Remote debugging Readthedocs builds with tmate
I recently ported a library I built, tensor-theorem-prover, from being a pure Python library to being a hybrid Python/Rust library using PyO3. Despite my being a beginner with Rust, it resulted in a nearly 20x speedup over the old pure Python implementation! However, it also broke the Readthedocs build for hosting the docs for the project. In the process of debugging this, I found a (very hacky) way to connect to a running Readthedocs build which made resolving my issue much easier, but I suspect it will be useful for anyone who’s struggling to debug builds on Readthedocs.
A fun way to spend a Saturday
The specific error for my build was that Sphinx was throwing an ImportError
whenever it tried to import the Python code with Rust bindings, despite everything working when I tested locally, and Readthedocs even being able to build the actual Python/Rust package without issue. After several hours of pushing a change to try to fix the build, waiting 5 minutes for the build to finish, see it fail, then repeat, I got frustrated and decided to just see if I can somehow ssh into the live build and debug it directly there.
I remembed the Github Action actions-tmate which provides exactly this functionality in Github using tmate, so figured it might work for Readthedocs too. However, there are several impediments to this working easily in Readthedocs. Specifically:
- Readthedocs doesn’t output the results of a command until the command has finished running, so you can’t see the SSH command output by
tmate -F
in the build output in order to connect. - Running
tmate
in the background also doesn’t work, I suspect Readthedocs must kill processes between commands or something
Fortunately, tmate lets you set up webhooks which it calls whenever it starts up a session, and contains all the info needed to connect! Combining this with ngrok makes it possible to get notified via webhook when the session starts so you can ssh in and debug to your heart’s desire.

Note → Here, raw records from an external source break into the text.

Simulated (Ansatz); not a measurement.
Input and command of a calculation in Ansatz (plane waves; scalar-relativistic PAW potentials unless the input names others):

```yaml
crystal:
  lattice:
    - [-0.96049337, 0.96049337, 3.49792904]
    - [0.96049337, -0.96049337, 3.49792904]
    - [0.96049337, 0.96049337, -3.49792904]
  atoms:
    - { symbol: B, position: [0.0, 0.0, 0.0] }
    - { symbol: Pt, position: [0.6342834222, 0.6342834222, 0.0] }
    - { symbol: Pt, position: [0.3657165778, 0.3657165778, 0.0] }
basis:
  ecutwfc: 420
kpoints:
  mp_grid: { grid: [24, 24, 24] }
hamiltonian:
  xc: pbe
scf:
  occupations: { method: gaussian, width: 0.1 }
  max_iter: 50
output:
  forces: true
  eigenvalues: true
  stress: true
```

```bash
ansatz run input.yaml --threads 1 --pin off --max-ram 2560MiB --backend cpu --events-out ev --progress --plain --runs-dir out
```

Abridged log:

The full steps to get this working are laid out below.
1. Set up and run ngrok on your local computer
Grab a copy of ngrok for your local machine from https://ngrok.com or via your package manager of choice. Start it up with ngrok http 5000
(the port doesn’t really matter much), and you should see an ouput like below.
Keep note of the URL, which in the example above is “https://ed59-81-107-232-184.eu.ngrok.io” for the next step.
2. Add the ngrok URL as an environment variable in Readthedocs
In the Readthedocs UI for your project, go to “Admin” then “Environment Variables” and add a new environment variable. The name should be “WEBHOOK”, and the value is the ngrok URL from step 1.
3. Set up your .readthedocs.yml
You can customize your Readthedocs build using a .readthedocs.yml
file in your Git repo. To set up tmate and remote debugging, configure your .readthedocs.yml
to look like the example below. This will install tmate, configure it to use your ngrok URL as a webhook, and begin running tmate during the build.
build:
os: ubuntu-22.04
apt_packages:
- tmate
jobs:
post_install:
- echo "set-option -g tmate-webhook-url '${WEBHOOK}'" >> ~/.tmate.conf
- tmate -F
Commit this change to your git repo so that Readthedocs starts building.
4. Monitor for the webhook at http://127.0.0.1:4000
Ngrok lets you see all incoming requests via a locally running web interface. Open you your web browser to http://127.0.0.1:4000
and keep an eye out for the webhook from Readthedocs, which should show up as a POST /
with a 403 Forbidden
response, since we’re not actually returning anything. We just want to see the info that got posted in the JSON
5. SSH into the running Readthedocs build
Once a webhook comes in, find the fields ssh_cmd_format
and stoken
. The ssh_cmd_format
field should look something like ssh %s@nyc1.tmate.io
, and the stoken
field should look like a random string of characters.
An example of what the webhook data looks like in the local ngrok UI, with the ssh_cmd_format
and stoken
fields highligted
Just replace the %s
in the ssh_cmd_format
with the value in stoken
, and copy / paste the command into a terminal on your local computer and run it.
6. Fist pump!
You should now have a working tmate terminal into your running Readthedocs build. Hopefully it should be a breeze to debug from there!
In my case, I solved my docs build bug about 5 minutes after getting this working. In case it’s useful to anyone else with the same issue with hybrid Rust/Python apps, the solution was to delete the main module folder containing Python code (tensor_theorem_prover
in my case) after running pip install .
. I don’t fully understand why this works, but it seems like somehow Python was finding the local folder rather than the compiled wheel with the rust code in it, and deleting the local module folder forced it to find the compiled module instead. ¯\_(ツ)_/¯
Hopefully this technique is helpful if you’re ever stuck debugging Readthedocs builds.